The Pacific country has “joined Vanuatu and other nations calling for a fossil fuels non-proliferation treaty,” Natano said. “It’s getting too hot and there is very (little) time to slow and reverse the increasing temperature. Therefore, it is essential to prioritize fast-acting strategies.”

Vanuatu and Tuvalu, along with other vulnerable nations, have been flexing their moral authority against the backdrop of recent climate-related disasters. The idea of a non-proliferation treaty for coal, oil and natural gas has previously been advanced by campaigners, religious authorities including the Vatican, and some scientists, but Natano’s speech gave it a boost in front of a global audience.

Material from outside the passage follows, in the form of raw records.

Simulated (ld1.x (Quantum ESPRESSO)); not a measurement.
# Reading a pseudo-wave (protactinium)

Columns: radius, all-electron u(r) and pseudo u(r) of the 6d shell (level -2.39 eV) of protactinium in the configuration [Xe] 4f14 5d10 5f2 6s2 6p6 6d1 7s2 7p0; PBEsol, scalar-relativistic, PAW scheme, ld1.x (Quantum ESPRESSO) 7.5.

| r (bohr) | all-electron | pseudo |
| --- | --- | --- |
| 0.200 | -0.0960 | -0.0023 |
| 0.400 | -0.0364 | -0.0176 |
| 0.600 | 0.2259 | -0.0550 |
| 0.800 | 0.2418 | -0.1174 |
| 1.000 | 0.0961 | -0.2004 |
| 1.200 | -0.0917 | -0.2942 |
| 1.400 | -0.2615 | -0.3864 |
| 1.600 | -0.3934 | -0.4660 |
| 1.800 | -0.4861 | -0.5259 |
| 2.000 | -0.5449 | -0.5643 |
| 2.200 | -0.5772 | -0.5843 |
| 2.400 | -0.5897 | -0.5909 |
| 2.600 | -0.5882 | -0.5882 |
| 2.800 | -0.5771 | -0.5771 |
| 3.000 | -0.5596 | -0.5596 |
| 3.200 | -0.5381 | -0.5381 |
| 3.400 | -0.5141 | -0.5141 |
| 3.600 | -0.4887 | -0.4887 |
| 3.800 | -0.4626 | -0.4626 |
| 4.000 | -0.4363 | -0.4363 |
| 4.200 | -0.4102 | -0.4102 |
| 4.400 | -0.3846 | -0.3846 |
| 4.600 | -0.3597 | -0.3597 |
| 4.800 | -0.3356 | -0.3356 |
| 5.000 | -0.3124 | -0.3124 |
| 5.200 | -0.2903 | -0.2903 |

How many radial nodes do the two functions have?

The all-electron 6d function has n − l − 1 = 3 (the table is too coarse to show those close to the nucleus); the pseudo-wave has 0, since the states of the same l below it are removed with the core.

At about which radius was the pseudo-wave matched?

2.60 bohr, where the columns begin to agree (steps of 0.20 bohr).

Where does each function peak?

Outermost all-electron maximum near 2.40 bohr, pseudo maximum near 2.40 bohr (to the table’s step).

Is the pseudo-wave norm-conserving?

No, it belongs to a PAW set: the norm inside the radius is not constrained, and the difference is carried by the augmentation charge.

A year ago at climate talks in Glasgow, a proposal to call for a “phase out” of coal — the dirtiest of the fossil fuels — was changed at the last minute to “phase down” by a demand from India, earning the wrath of vulnerable countries.

Since then the global energy crunch triggered by the Russian invasion of Ukraine has prompted a scramble by some countries and companies seeking to tap fresh gas and oil sources.

Pushing back against that, vulnerable nations also called for a global tax on the profits of fossil fuel corporations that are making billions of dollars daily from sky-high energy prices.

“It is about time that these companies are made to pay a global carbon tax on their profits as a source of funding for loss and damage,” said Gaston Browne, prime minister of Antigua and Barbuda. “Profligate producers of fossil fuels have benefited from extortionate profits at the expense of human civilization.”

The idea of a windfall tax on carbon profits has gained traction in recent months amid sky-high earnings for oil and gas corporations even as consumers struggle to pay for heating their homes and filling their cars. For the first time, U.N. climate conference delegates are to discuss demands by developing nations that the richest, most polluting countries pay compensation for damage wreaked on them by climate change, which in climate negotiations is called “loss and damage.”